It was hard to argue. Our baby Lulu was nearly five months old and we had a babysitter. I decided it was Date Night in America, dammit. Getting the glass of red Burgundy to go with my veal—even though I’d already had a martini—was fine. Date Night only comes once a week, after all. Maybe I’d even have a digestif with our dessert.
For the last few years, Emily and I have had something that we call Date Night in America. (At first, we viewed it as a joke; there was no Passover question of Why is this night different from all other nights that we’d ask beforehand.)
There was something so chic about date night when I was a kid. Every Saturday evening at around 5:30, my dad and his wife would start getting dressed. He’d wear a suit and tie with a few (too many) spritzes of Polo cologne out of the green bottle. My stepmother always had her best dresses saved for their one night out—the way some parents have their Sunday best for church. They’d get dinner, see a movie or a show, and usually arrive home just before midnight. Everything about it seemed like the epitome of class; I envisioned their meals taking place at spots that looked like the snooty French restaurant Jake and Elwood crash in The Blues Brothers. Along with other middle-class totems, like getting to go to the mall without a parent or finally getting asked to man the grill in the backyard, date night seemed to me something you earned.

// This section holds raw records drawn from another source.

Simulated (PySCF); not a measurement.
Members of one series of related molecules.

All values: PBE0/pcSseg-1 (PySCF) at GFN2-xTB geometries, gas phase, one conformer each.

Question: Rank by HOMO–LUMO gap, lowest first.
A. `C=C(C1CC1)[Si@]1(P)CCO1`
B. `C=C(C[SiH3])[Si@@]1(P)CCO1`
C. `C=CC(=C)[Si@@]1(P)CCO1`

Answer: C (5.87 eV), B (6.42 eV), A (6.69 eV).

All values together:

Then I became an adult and the idea of a night out started to take on a different meaning. At first, in my unmarried 20s, I played with the idea that couples who made a point of having a date night needed it. I based that idea solely on the fact that my father and stepmother had eventually ended their marriage, and I started believing that they’d used the one night a week to tell themselves that they were doing everything they could to keep things going, that those Saturday nights would keep their marriage humming along despite the heap of personal problems that they couldn’t hide. I harbored that idea well into my 30s—even five or ten years into my own marriage. My wife and I have always had a good time, and we often went out together multiple nights a week—why would we need a date night? Shouldn’t every night be one? Isn’t that what romance is?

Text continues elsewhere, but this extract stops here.